After coming out of a recent bout of burnout, I'm realizing it would've been easier if I was able to push back against unreasonable requests on my time. I work for a small consultancy, so they often need new sets of skills and their clients often care only about time-to-market.
Come to think of it, this has been true of most companies I've worked at. They talk a good game about best practices, agile, tooling, training, whatever... but when push comes to shove they'd rather have 3 more stories than honor previous commitments to regular tech debt stories, training, or even 40h weeks. They often can't even "waterfall" 2w of work without changing scope or priorities mid-sprint, and get mad when you bring it up/try to improve the system.

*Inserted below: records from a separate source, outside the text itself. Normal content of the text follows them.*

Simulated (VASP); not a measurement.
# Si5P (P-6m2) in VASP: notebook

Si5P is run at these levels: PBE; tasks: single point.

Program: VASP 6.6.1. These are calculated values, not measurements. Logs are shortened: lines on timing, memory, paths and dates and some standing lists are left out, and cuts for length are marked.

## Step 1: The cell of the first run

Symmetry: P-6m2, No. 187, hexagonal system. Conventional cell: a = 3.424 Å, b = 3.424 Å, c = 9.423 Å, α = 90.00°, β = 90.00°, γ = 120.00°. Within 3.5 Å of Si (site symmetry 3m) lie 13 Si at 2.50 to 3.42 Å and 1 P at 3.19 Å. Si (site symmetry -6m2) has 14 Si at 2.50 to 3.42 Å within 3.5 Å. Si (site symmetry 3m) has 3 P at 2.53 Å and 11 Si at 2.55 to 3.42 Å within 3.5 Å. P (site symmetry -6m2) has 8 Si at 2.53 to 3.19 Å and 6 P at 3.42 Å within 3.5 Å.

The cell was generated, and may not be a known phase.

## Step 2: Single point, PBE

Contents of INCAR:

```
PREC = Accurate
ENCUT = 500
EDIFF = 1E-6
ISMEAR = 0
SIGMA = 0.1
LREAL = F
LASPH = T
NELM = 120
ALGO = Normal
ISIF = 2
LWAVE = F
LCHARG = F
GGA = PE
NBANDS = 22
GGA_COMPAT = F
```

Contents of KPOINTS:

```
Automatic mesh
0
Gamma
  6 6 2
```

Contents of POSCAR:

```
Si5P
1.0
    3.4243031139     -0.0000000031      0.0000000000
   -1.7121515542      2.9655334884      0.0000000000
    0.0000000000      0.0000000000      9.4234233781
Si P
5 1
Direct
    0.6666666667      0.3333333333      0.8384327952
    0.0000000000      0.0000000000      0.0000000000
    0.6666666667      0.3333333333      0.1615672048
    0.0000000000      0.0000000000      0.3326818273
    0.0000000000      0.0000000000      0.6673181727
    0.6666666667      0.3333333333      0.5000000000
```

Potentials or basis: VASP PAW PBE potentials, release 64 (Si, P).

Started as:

I'm tired of the same promises, but have also enabled this behavior-- I don't feel like I can say no. At my next company I'd like to gain their trust, but also set expectations and boundaries up front so I can have a life outside of work. I'd also like to push back against overtime or using my own time to brush up on some tech that they need because they were unable to plan properly (without sounding like a know-it-all). I'd like a two-way street.
*How can I achieve this while still gaining trust?* Are there good questions to ask or flags to look for in interviews?
On a related note: I've heard govt jobs are a good place to have a 9-5 and a life outside of work, but worry about outdated tech draining my energy (I'd be happy to have the time for hobby projects, but can lack the energy if work is hours and hours of mind-numbing stuff).